Page 003 - Ghost Shit

More exposition on this page. There’s a lot of important info that needs to be established here, but… it’s hard to establish it when presumably every character already knows it. Let’s start with an easy one, though: Jasper’s dad, Rex, is dead.

It’s not hard to communicate this though. A ghost shows up, and Jasper calls him “Dad”, easy as. But that leaves infoes two and three, which are a bit trickier: Jasper’s friends know Rex is dead, and they can’t see ghosts.

If you can’t make something explicitly clear, and need to exposit it more subtly, I find it helps to reiterate it. Find natural ways to bring up the information, and even if they’re not that obvious on their own, if you let them accumulate the audience will eventually figure that out.

In Foreach I need to establish something important– only Jasper can see ghosts. But Jasper knows this, and all Jasper’s friends know this, so who would ever think to mention this? My best bet is to have the characters act in ways that only make sense if this is true, and let you figure it out on your own.

Here, we’re given a few signs:

Even if you don’t figure it out from this information combined… it doesn’t hugely matter yet anyway, you won’t be actively confused by the events in the story if that’s the case. But if you ever find yourself puzzling over why the characters act the way they do, the accumulation of information will eventually flip that switch in your head.

While we’re here, let’s talk about Rex’s design. Rex is a dog, like Jasper, but where Jasper is like a fluffy lapdog, Rex is a hound. His ears are pointed and alert, and his snout is a sturdy and reliable brick shape, although he's still able to open it up wide for his characteristic grins. His eyes are sealed shut, giving him an emotional distance from the viewer and his surroundings. With no eyes to ground his expressions, he feels just a little less personable and a little harder to relate to. The eyes sap him of his vulnerability, which works for him, since he likes to project the image of the invulnerable, all-knowing patriarch. Despite that, his big floating eyebrows keep him expressive and boisterous, like an ideal Australian dad ought to be. Similarly, his big round body projects a kind of humility-- he's not some kind of rippling muscular action hero, he's a guy who's not concerned about the shape of his body, the kind of guy you can chuck back some beers with round the TV while you watch the rugby. 

Page 004 - Appeal

Here we are– the first Debate in the comic.

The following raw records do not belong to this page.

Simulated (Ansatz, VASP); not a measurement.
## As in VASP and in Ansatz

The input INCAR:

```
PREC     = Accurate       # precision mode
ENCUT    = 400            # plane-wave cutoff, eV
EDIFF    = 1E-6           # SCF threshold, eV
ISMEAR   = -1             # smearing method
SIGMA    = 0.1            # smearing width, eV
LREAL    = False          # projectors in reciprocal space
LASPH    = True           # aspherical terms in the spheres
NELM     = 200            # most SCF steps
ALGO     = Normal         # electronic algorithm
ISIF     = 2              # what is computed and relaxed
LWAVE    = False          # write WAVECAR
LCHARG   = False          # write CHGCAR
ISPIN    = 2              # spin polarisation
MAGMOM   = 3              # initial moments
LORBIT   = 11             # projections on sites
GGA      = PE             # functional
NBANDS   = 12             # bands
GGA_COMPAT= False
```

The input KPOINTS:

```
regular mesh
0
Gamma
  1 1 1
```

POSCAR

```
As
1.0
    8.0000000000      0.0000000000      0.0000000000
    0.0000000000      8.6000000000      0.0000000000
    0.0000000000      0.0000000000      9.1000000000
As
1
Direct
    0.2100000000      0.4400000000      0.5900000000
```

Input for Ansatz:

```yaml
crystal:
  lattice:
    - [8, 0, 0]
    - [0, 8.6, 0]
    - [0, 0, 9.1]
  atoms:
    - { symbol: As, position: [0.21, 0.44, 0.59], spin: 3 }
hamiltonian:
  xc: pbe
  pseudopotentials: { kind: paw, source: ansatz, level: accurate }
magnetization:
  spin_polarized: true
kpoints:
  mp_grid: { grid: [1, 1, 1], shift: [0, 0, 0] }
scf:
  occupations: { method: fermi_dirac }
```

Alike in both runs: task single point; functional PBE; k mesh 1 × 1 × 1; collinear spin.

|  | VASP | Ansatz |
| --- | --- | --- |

This is an important page in the comic, because it’s one where I burned out on it before I could finish all the panels I wanted to do. And I felt like shit about that! As a result, it’s a pretty light page artwise. There’s a few panels at the start and end but there’s a veritably heroic block of text smack bang in the middle. And you know what?

Nobody gave a shit!

As it turns out, my ideal words-to-panels ratio was entirely invented, and only existed in my head. Turns out the big block of text reads fine! This was an important lesson for two reasons. The first was that it gave me peace of mind in future when having large stretches of dialogue with no pictures. The second was that it basically vanquished a lot of my perfectionism surrounding the comic. It’s easy to get fixated on all these little details when in practice nobody really cares about all those little details as long as they’re being carried by the story.

Rhys has a saying he got from his animation course, which goes “could be better”. You look at the thing you’ve drawn, you say “could be better” and then you move the fuck on! Peri, too, has a related saying, which goes “Perfect is the enemy of good, Good is the enemy of done”. Better get the thing finished than agonise over every little detail.

So far I’ve never had a page suffer an unplanned delay, which I’m pretty proud of so far. And part of the reason for that is my willingness to cut corners. The best kind of story is a story that reaches its ending. Gods willing, I’ll get there soon enough.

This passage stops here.